A Pocket Guide to Whitstable, Kent

Home of the famed Whitstable Oyster Festival and Wheeler’s Oyster Bar, this coastal Kent town is one that loves its seafood. Fuelled up, we’re leading you to Whitstable’s best self-catering cottages via independent shops, old-world pubs, an unassuming Michelin-starred restaurant and golden-hour walks along the shingle beach.

The Kentish Riviera is splattered with seaside towns that have ridden the waves of boom and bust. In recent years destinations such as Margate, Deal and Folkestone have undergone a new ripple of revival as city types have washed up on their shores.

What we love about Whitstable is that, between its third-wave cafés, indie shops peddling sustainable crafts, industrial-luxe accommodation and smattering of Banksy-style street art, it retains that same charming coastal character that first drew holidaymakers here in the mid-18th century.

Indeed, people have been chugging oysters in Whitstable since Roman times - and that doesn't look likely to change soon. This is a town that knows how to eat well. Beyond the pretty pink Wheeler's Oyster Bar, you'll find some of Kent's best restaurants, including the Michelin-starred Sportsman and chippies that have been local favourites since the 50s.

Yet when you've finished gorging on Kent's bounty, walks along the Tankerton Slopes or the wilder West Beach at golden hour are the perfect salve for city stresses - and it's this that makes Whitsable the perfect spot for a long-weekend break. It's a mere 90-minute drive from London (just 20 from nearby Canterbury) or an hour and 20 by train.

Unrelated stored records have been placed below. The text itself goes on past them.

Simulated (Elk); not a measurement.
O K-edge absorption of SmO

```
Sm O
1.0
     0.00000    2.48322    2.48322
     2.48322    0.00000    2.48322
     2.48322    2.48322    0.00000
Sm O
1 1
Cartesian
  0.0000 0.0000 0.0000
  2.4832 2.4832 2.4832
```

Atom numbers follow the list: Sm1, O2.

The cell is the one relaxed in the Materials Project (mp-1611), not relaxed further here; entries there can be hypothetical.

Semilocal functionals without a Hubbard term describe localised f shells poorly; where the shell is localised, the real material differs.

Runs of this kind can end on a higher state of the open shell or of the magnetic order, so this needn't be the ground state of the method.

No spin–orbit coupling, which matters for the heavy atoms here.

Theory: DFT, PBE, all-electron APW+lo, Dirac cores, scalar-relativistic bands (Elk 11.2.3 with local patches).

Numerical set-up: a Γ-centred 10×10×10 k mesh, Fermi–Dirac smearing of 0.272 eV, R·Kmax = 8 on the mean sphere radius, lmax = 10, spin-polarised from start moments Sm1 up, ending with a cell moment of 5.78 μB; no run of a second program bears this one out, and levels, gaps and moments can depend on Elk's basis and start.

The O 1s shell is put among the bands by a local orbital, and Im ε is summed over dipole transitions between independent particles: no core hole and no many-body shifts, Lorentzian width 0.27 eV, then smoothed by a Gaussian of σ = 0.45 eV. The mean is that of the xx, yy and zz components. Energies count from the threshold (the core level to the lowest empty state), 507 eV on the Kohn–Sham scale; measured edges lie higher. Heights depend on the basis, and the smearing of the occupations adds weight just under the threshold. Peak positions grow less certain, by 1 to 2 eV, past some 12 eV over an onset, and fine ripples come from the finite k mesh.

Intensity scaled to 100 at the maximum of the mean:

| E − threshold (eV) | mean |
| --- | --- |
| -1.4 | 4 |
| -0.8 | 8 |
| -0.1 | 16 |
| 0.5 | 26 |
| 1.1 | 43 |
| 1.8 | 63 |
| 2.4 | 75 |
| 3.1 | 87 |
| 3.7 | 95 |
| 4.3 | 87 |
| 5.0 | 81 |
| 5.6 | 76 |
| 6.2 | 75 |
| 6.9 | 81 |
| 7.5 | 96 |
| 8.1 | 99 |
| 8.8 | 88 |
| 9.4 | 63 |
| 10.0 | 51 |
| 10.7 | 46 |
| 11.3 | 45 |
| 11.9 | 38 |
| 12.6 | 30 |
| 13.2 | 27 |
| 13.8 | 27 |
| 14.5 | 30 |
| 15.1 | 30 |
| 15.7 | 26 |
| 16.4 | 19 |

We've stomped across the shingle, knocked back pints in The Neppy and bedded down in Whitstable's most quaint coastal cottages to find the best places for you to soak up this seaside town. As locals say: keep clam and eat oysters.


The Old Grain Store

This converted 19th-century warehouse wouldn’t look out of place in a glossy interior-design magazine. Across two storeys you’ll find bevelled mirrors propped against whitewashed brickwork, retro arcade games, reclaimed gymnasium floorboards and mid-century furniture illuminated by strung-up Edison bulbs. There are plenty of modern comforts too, with an open-plan kitchen-reception (vintage crockery, of course) and two spacious double bedrooms, plus two extra beds if needed. The raw-wood dining table seats 10, so make the short walk from here to Whitstable Fish Market to reel in the catch of the day for supper.


22 Norfolk Street CT4 4HB


Tides Cottage

Perched on the seafront, this small but characterful cottage embodies everything we love about coastal living, minus the kitsch. Sleeping up to six people, it’s all soft linens, salvaged materials, curtained reading nooks, open fires and soul-stirring views across the shingle. Better yet, the owners’ hut on the wild West Beach is available for hire too. With this as your base, days spent swimming and paddleboarding are best ended with toasted marshmallows around the firepit. Note that there’s no direct road access to the cottage, but any hassle unloading the car is remedied by sweet seclusion.


Address available upon booking


The Front Rooms

The Front Rooms is a name that’s been whispered among Londoners who regularly wash up on the Kentish Riviera. An ode to all things whitewashed, this Victorian townhouse turned three-bedroom B&B is run by a former art-gallery owner and interiors stylist – and it shows. Flecked with photography, sculpture and contemporary art, it’s a tranquil base for city dwellers in need of a wind-down between brooding beach walks and chugging oysters. Breakfast is served to your room each morning.


9 Tower Parade CT5 2BJ


The Boathouse

The family-run Hotel Continental is one of the grand dames of Whitstable’s seafront, but it’s its self-catering sister properties that have really piqued our interest. Choose from one of 12 150-year-old converted Fisherman’s Huts that line the boardwalk (and sleep as many as four adults and two children) or, our favourite, The Boathouse. Set between Harbour Street and the beach, it’s split into three properties that can be booked individually or together by groups. Find us stewing in the freestanding bathtub looking out across the estuary.


Sea Wall CT5 1BX

This image is on holiday


The Lighthouse

Stay away from the fray in this New England-style clapboard house set on a cliff in Herne Bay, an hour’s walk (or 15-minute drive) east. This is among Kent’s most romantic and lesser-trodden stretches of coast, framed by deserted beaches and a 90-acre nature reserve. An earthy-blue set-up complements expansive sea vistas (the octagonal living room and viewing tower are the best spots for wave-watching), while there’s also a smart modern kitchen, arts-and-crafts room and, outside, a cliffside garden and heated pool. Sleeps eight.